The enhanced transfer properties of mass and heat in a micro environment facilitate the chemical synthesis with improved efficiency and reproducibility. The superiority of microfluidic reaction with regard to precise synthetic-condition control, on-line sample characterization, as well as parallel operation has been demonstrated based on the study of CdSe, CdS, and so on .
In this study, a triple-ligand system (trioctylphosphine oxide–oleic acid–oleylamine) was designed to synthesize small sized CdSe NCs, and a capillary microreactor was set up to realize the controllable residence time. For the as-formed CdSe NCs, zinc diethyl dithiocarbamate was utilized as an environmental-benign ZnS source to synthesize CdSe/ZnS core-shell structures, and UV–Vis, PL, EDS, XRD, as well as HRTEM were utilized to characterize the formed NCs.

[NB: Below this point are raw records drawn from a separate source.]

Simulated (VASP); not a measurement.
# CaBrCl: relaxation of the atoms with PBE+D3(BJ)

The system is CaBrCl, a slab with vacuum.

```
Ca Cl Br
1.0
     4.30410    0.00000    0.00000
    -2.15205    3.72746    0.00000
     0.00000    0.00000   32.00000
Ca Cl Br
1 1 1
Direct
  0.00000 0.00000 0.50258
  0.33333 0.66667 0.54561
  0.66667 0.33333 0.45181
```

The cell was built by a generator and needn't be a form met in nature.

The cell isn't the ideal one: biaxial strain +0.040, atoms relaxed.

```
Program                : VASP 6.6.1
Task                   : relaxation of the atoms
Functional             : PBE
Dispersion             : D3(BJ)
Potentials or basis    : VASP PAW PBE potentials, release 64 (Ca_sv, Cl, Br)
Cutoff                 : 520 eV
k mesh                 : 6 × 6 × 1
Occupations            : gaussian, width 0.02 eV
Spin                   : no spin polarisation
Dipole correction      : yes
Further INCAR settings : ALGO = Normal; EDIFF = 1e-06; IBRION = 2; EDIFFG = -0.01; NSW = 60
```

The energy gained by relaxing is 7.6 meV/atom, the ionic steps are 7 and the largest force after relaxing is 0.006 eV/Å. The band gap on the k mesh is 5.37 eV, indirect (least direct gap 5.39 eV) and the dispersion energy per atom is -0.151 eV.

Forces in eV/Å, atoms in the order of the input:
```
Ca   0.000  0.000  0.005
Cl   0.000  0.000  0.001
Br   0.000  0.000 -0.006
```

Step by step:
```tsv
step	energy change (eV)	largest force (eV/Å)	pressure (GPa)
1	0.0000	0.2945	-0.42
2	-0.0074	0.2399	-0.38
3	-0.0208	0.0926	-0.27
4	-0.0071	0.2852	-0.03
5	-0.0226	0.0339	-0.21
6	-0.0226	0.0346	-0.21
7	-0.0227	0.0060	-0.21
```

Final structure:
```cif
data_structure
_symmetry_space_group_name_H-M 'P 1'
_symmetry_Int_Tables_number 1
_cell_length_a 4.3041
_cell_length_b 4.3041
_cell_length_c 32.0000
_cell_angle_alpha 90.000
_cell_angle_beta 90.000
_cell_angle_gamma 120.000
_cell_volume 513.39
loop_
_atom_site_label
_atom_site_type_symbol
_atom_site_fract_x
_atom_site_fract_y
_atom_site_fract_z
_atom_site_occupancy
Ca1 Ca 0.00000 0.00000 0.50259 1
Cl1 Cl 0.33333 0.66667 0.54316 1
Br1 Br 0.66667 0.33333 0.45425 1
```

Cadmium oxide (CdO, SCR, 99.9%), selenium (Se, SCR, 99.5%), trioctylphosphine (TOP, Fluka, 90%), trioctylphosphine oxide (TOPO, Fluka, 98%), 1-octadecene (ODE, Fisher, 90%), oleic acid (OA, SCR, 90%), oleylamine (OLA, Fluka, 70%,), zinc diethyl dithiocarbamate (ZDC, Shanghai Dunhuang Chemical Plant, 99%) analytic grade methanol, and chloroform (SCR) were used directly without further processing.
UV–vis absorption spectra were measured at room temperature with a Cary 100 UV–vis spectrometer (Varian). PL spectra were acquired at room temperature with a Cary Eclipse spectrofluorometer on colloidal solutions with an optical density of less than 0.2 at the excitation wavelength (430 nm). PL quantum efficiency measurements were performed as described in Ref. , utilizing Rhodamine 6 G as a reference. Powder XRD measurements were performed on a D/max2550 X-ray diffraction system (Rigaku). Samples for XRD measurements were prepared by dropping a colloidal suspension of NCs in chloroform on a standard single crystal Si wafer and evaporating the solvent. A JEM-2100F high resolution transmission electron microscope (HRTEM) was used to evaluate the microstructures of the prepared NCs, and the sample was prepared by dipping an amorphous carbon–copper grid in a dilute chloroform dispersed NC solution, then the sample was left to evaporate at room temperature. Energy-dispersive spectrum (EDS) was acquired usinga scanning electron microscope (JSM-6360LV, JEOL) equipped with EDX (FALCON, EDAX, America).
Synthesis of CdSe NCs
In a typical synthesis, a Se stock solution was prepared by dissolving 79 mg of Se powder in 2 mL TOP. The obtained solution was further diluted with 2 mL ODE. Meanwhile, a suspension of 12.85 mg CdO, 0.25 mL OA, 2 mL OLA, and 1.75 mL ODE washeated at 150 °C with stirring to prepare a clear yellow cadmium precursor solution. Before being drawn into the syringes, the two stock solutions were thoroughly degassed. Details for the experiments can be found elsewhere .
Synthesis of CdSe/ZnS NCs
CdSe NCs were utilized as formed. Single-molecular ZDC (0.5 mmol) dissolved in TOP (2 mL), and OLA (2 mL) was chosen as S and Zn sources. The set-up exhibited in Fig. 1 was applied for the synthesis. During the operation, equal-volume solutions of CdSe and ZnS precursors were delivered by a syringe pump under the same flow rate; after being mixed by a convective micromixer, two stock solutions were entered into a heated PTFE capillary for the overcoating process.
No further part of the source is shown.